She was fresh out of college
The first one in her family to go
and California seemed like heaven,
Pulaski, Tennessee was her home
She worked on losing her southern accent
and turned her back on her Baptist ways
She bought some clothes that barely covered her fair skinned body,
Went to Nashville and caught a plane
The clouds rushed beneath her
as the LA smog filled the air
She smiled when the airlock opened
and the Pacific breeze blew through her hair
She thought about the boys from Alabama
Who came into town every Friday night
and drank beer out of big glass quart bottles
and left their trail of blood and tears behind
She thought the men from California would be different
She'd grown up watching them on her TV
But the men she came to know in California
Left her longing for Pulaski, Tennessee
Good ideas always start with a full glass
and just breathing here can make a girl's nose bleed
Dreams here live and die just like a stray dog
on a dirt road somewhere in Tennessee
The storefronts all filled up with eyeballs
As the policemen clear out the street
For a line of cars with their headlights burning
Driving slow through Pulaski, Tennessee
Once I started taking notice of this little "gem", the first thing that grabbed my attention was the backing vocals going "ooo-ooo-ooh" following the choruses and with Neffs pedal steel carefully blending in at the end. I also dig the accordion - I suppose it's Jay playing that. Far from my favorite instrument, but here I think it fits the song perfect. The production is awesome, just turn up the volume and listen to the woody bass and the muffled kick-drum, and the sound of the room it was recorded in.
The song, in my view, serves as a stellar example of Cooley's songwriting. The melody, chord progression and groove can hardly be said to be original, but this is Cooley's strength as a songwriter; it's all about making clichés work. Also the theme it self, small-town girl leaving home to explore the world is nothing new, however the imagery and the darkness that seeps in towards the end sets it apart from "the average country tune".
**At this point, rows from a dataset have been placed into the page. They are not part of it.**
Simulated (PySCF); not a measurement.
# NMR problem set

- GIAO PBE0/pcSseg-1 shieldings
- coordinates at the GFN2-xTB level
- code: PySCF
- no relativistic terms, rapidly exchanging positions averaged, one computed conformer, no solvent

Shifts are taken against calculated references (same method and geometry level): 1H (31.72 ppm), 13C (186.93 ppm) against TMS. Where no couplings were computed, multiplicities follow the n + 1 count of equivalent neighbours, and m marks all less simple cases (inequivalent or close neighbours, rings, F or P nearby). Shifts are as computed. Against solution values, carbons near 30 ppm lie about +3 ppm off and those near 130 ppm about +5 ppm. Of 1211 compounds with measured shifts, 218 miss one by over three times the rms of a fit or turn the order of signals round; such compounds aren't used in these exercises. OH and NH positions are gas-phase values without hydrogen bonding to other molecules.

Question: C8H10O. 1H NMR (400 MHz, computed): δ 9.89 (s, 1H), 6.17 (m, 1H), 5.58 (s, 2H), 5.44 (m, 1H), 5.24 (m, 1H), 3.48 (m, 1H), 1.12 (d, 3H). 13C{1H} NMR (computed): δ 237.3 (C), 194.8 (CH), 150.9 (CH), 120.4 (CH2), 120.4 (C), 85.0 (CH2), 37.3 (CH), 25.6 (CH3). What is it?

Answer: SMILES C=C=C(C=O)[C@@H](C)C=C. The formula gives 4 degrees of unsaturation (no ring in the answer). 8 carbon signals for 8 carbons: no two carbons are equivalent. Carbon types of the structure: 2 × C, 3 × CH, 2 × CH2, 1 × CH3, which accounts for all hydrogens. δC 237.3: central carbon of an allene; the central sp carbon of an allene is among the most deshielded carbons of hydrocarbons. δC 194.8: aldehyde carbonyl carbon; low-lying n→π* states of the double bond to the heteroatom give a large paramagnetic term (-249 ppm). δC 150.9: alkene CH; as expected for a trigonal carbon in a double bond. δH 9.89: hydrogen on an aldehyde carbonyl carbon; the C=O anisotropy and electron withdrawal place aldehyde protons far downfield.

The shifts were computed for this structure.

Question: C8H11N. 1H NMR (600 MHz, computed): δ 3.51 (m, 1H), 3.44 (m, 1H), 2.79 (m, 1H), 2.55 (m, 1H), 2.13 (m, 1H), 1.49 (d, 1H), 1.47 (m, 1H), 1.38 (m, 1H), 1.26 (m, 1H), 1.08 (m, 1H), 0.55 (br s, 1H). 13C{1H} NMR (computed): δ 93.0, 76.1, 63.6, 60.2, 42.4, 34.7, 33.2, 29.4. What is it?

What really makes the lyrics work for me is what is not being said. The girl goes to California, but what really happens there? Did she only go there to seek out the men or did she have a go at a career in the entertainment industry?
There was a thread about the interpretation of the last couple of verses back in september last year;
RaidPanther88 wrote:I always interpreted the ending as her dying from a drug overdose, probably cocaine. She goes to California, it doesn't meet her expectations, falls in with the wrong people. The line about the nose bleeding makes me think of cocaine, a line of cars driving through the night with policemen clearing out the street makes me think of a line of cars driving down the road "rubbernecking" at a tragedy along the side, and then the line of cars driving slow through Pulaski at the end of the song makes me think of a line of cars driving slow in a funeral procession. My interpretation, at least.
Smitty wrote:The only concrete detail is that there's a funeral back in Pulaski, - "policemen clear out the street, for a the line of cars with their headlights burning" is the procession after they've brought her body home; I think the overdose assumption works, but I personally always thought she was a victim of domestic violence, hence the "the men she came to know in California left her longing for Pulaski, Tennessee"
Both interpretations seems reasonable to me. But what about the headlights of the cars? Do they have the funeral procession in the middle of the night? And why are cops needed to clear the streets in a town with less than 8000 inhabitants? I'm wondering if perhaps this girl became some kind of a celebrity over there in California?
Cooley talks about the song and why he chose Pulaski in GGB Episode #2. I also noticed the street stradling the west wall of The 40 Watt Club in Athens is called Pulaski Street. You have to cross it on your way back to the Dazed Inn or the Courtyard after the show.